--- a/src/HOL/Ring_and_Field.thy Fri Mar 02 15:43:20 2007 +0100
+++ b/src/HOL/Ring_and_Field.thy Fri Mar 02 15:43:21 2007 +0100
@@ -23,17 +23,17 @@
\end{itemize}
*}
-axclass semiring \<subseteq> ab_semigroup_add, semigroup_mult
- left_distrib: "(a + b) * c = a * c + b * c"
- right_distrib: "a * (b + c) = a * b + a * c"
+class semiring = ab_semigroup_add + semigroup_mult +
+ assumes left_distrib: "(a \<^loc>+ b) \<^loc>* c = a \<^loc>* c \<^loc>+ b \<^loc>* c"
+ assumes right_distrib: "a \<^loc>* (b \<^loc>+ c) = a \<^loc>* b \<^loc>+ a \<^loc>* c"
-axclass mult_zero \<subseteq> times, zero
- mult_zero_left [simp]: "0 * a = 0"
- mult_zero_right [simp]: "a * 0 = 0"
+class mult_zero = times + zero +
+ assumes mult_zero_left [simp]: "\<^loc>0 \<^loc>* a = \<^loc>0"
+ assumes mult_zero_right [simp]: "a \<^loc>* \<^loc>0 = \<^loc>0"
-axclass semiring_0 \<subseteq> semiring, comm_monoid_add, mult_zero
+class semiring_0 = semiring + comm_monoid_add + mult_zero
-axclass semiring_0_cancel \<subseteq> semiring, comm_monoid_add, cancel_ab_semigroup_add
+class semiring_0_cancel = semiring + comm_monoid_add + cancel_ab_semigroup_add
instance semiring_0_cancel \<subseteq> semiring_0
proof
@@ -49,8 +49,8 @@
by (simp only: add_left_cancel)
qed
-axclass comm_semiring \<subseteq> ab_semigroup_add, ab_semigroup_mult
- distrib: "(a + b) * c = a * c + b * c"
+class comm_semiring = ab_semigroup_add + ab_semigroup_mult +
+ assumes distrib: "(a \<^loc>+ b) \<^loc>* c = a \<^loc>* c \<^loc>+ b \<^loc>* c"
instance comm_semiring \<subseteq> semiring
proof
@@ -62,37 +62,38 @@
finally show "a * (b + c) = a * b + a * c" by blast
qed
-axclass comm_semiring_0 \<subseteq> comm_semiring, comm_monoid_add, mult_zero
+class comm_semiring_0 = comm_semiring + comm_monoid_add + mult_zero
instance comm_semiring_0 \<subseteq> semiring_0 ..
-axclass comm_semiring_0_cancel \<subseteq> comm_semiring, comm_monoid_add, cancel_ab_semigroup_add
+class comm_semiring_0_cancel = comm_semiring + comm_monoid_add + cancel_ab_semigroup_add
instance comm_semiring_0_cancel \<subseteq> semiring_0_cancel ..
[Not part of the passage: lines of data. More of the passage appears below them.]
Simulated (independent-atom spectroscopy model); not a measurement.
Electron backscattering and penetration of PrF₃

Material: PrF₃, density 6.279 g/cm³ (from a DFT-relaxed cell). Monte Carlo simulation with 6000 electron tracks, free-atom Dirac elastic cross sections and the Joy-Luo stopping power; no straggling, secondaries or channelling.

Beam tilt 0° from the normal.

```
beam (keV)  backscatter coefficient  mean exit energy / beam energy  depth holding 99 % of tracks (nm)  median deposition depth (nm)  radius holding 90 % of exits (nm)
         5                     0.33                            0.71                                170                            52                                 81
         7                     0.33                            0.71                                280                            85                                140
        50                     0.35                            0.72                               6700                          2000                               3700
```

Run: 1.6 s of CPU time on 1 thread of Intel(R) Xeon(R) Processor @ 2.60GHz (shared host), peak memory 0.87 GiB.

instance comm_semiring_0_cancel \<subseteq> comm_semiring_0 ..
-axclass zero_neq_one \<subseteq> zero, one
- zero_neq_one [simp]: "0 \<noteq> 1"
+class zero_neq_one = zero + one +
+ assumes zero_neq_one [simp]: "\<^loc>0 \<noteq> \<^loc>1"
-axclass semiring_1 \<subseteq> zero_neq_one, semiring_0, monoid_mult
+class semiring_1 = zero_neq_one + semiring_0 + monoid_mult
-axclass comm_semiring_1 \<subseteq> zero_neq_one, comm_semiring_0, comm_monoid_mult (* previously almost_semiring *)
+class comm_semiring_1 = zero_neq_one + comm_semiring_0 + comm_monoid_mult
+ (*previously almost_semiring*)
instance comm_semiring_1 \<subseteq> semiring_1 ..
-axclass no_zero_divisors \<subseteq> zero, times
- no_zero_divisors: "a \<noteq> 0 \<Longrightarrow> b \<noteq> 0 \<Longrightarrow> a * b \<noteq> 0"
+class no_zero_divisors = zero + times +
+ assumes no_zero_divisors: "a \<noteq> \<^loc>0 \<Longrightarrow> b \<noteq> \<^loc>0 \<Longrightarrow> a \<^loc>* b \<noteq> \<^loc>0"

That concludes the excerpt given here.